Once you own it bring the registration card to your gun club and have them call for your LTATT. The staff at gun clubs have far more regular contact with the CFO's office than you or I and know who to talk to to get it moving.
This is specific to Ontario. In the rest of Canada a person is allowed to get their own LTATT.
Tonysa13, the rules vary from province to province, posting your location in your profile can help get you more information that's relevant you you.
Buying new and buying used are pretty much the same, the seller calls the CFO and initiates the transfer to the buyer and is given a reference number. The buyer may or may not need to call the CFO to provide information to complete the transfer, this is where you'd need the transfer reference number.
Then, an indeterminate amount of time later the transfer will be completed, and the seller will need to make arrangements to get the gun to the buyer. You could arrange to have a courier pick it up and do door to door service, in which case no special ATT is needed since it is the courier transporting the firearm. If the buyer needs to pick it up from a depot or post office they will need an ATT from that location to their house. If the seller needs to bring the gun to the post office or courier depot they will need an ATT from their house to that location.

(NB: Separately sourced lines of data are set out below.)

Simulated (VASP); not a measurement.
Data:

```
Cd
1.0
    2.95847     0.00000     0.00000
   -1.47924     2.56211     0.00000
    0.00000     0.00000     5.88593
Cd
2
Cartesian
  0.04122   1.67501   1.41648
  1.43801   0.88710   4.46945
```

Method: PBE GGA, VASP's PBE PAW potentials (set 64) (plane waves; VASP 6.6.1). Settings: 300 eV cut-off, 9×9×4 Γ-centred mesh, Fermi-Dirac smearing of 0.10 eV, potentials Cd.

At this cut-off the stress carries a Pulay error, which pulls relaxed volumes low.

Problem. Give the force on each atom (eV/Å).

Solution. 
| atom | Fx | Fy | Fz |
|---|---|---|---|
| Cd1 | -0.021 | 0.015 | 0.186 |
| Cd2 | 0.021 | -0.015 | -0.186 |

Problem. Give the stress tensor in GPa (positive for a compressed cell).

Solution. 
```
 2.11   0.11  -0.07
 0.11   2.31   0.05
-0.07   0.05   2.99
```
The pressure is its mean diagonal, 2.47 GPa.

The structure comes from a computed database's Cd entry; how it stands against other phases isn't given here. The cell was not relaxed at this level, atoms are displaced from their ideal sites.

In all cases I've heard of, the CFO will make such special ATTs last as short as possible, so if you get the ATT for Friday night, but work late and can't make it to the post office you will need to wait until Monday to call in again and request a new STATT.
In all cases, read the fine print on your ATT. What someone else's says has no bearing on what yours says or permits you to do. "Normal" ATTs vary from province to province, and in some cases from person to person. Doublecheck what yours says, if you violate it and get caught you will face criminal charges, even if the violation only occured because of a clerical error on the part of the CFO.